Abstract

Population growth and higher living standards have resulted in ever-increasing demand for water. For the present study natural recharge was computed from a water balance model and daily water level fluctuations were measured to study the increase in water level due to artificial recharge. Numerical models were developed using MODFLOW to analyze the feasibility of different artificial recharge arrangements such as check dam and percolation pond with percolation wells individually and in combination and evaluate the effectiveness of the structures in recharging the aquifer. The maximum increase in water level was found to be 3.46 m, 2.54 m and 4.7 m respectively for the check dam, percolation pond with three percolation wells and combined structure arrangement after 2 years of artificial recharge. The zone of influence was obtained as 400 m, 600 m and 500 m respectively for the check dam, percolation pond and combined structure system. Water level fluctuations also proved the same. Water level increase obtained from the natural recharge study was only of the order of 0.2 m. Artificial recharge is found to be very effective for sustainable development of water resources and the percolation pond was found to be the most appropriate structure for groundwater recharge for the study area.

INTRODUCTION

Urbanization, industrialization and agriculture needs continue to compete, environmental requirements will be stressed and groundwater quality is declining. Artificial groundwater recharge is essential for sustainable development of water resources for countries where large variations exist in rainfall distribution. Changing precipitation patterns together with increased evapotranspiration linked to increased temperatures can affect groundwater recharge rates. Maintaining groundwater levels would minimize carbon footprint and maximize agrarian resilience to hydro-climatic change as groundwater can act as a buffer source during the vagaries of climate. A depleted aquifer means higher emission of greenhouse gases for pumping groundwater from deeper layers during periods of drought. Groundwater resources are over-exploited in 45% of Tamil Nadu's area and demarcated as black areas.

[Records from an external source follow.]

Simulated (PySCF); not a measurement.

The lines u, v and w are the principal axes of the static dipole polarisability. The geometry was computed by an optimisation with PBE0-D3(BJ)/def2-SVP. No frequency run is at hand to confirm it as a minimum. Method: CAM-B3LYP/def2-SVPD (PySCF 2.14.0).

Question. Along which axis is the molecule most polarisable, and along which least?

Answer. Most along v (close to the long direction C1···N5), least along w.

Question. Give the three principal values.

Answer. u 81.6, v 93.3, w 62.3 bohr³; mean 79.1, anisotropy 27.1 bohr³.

Artificial recharge is defined as the process of replenishing the aquifer by augmenting the natural infiltration process through various methods designed depending on the topographic, lithologic, and soil conditions. Artificial recharge is expected to become increasingly necessary in the future as urbanization is taking place at a faster pace and the growing population requires more water, which can be provided by storing water in times of surplus in the underground reservoir. Recharge systems can be used to clean water of poor quality, as soil acts as a natural filter. Recharge is also a good option to control sea water ingress in coastal areas (Singh 2014; Lal & Datta 2018).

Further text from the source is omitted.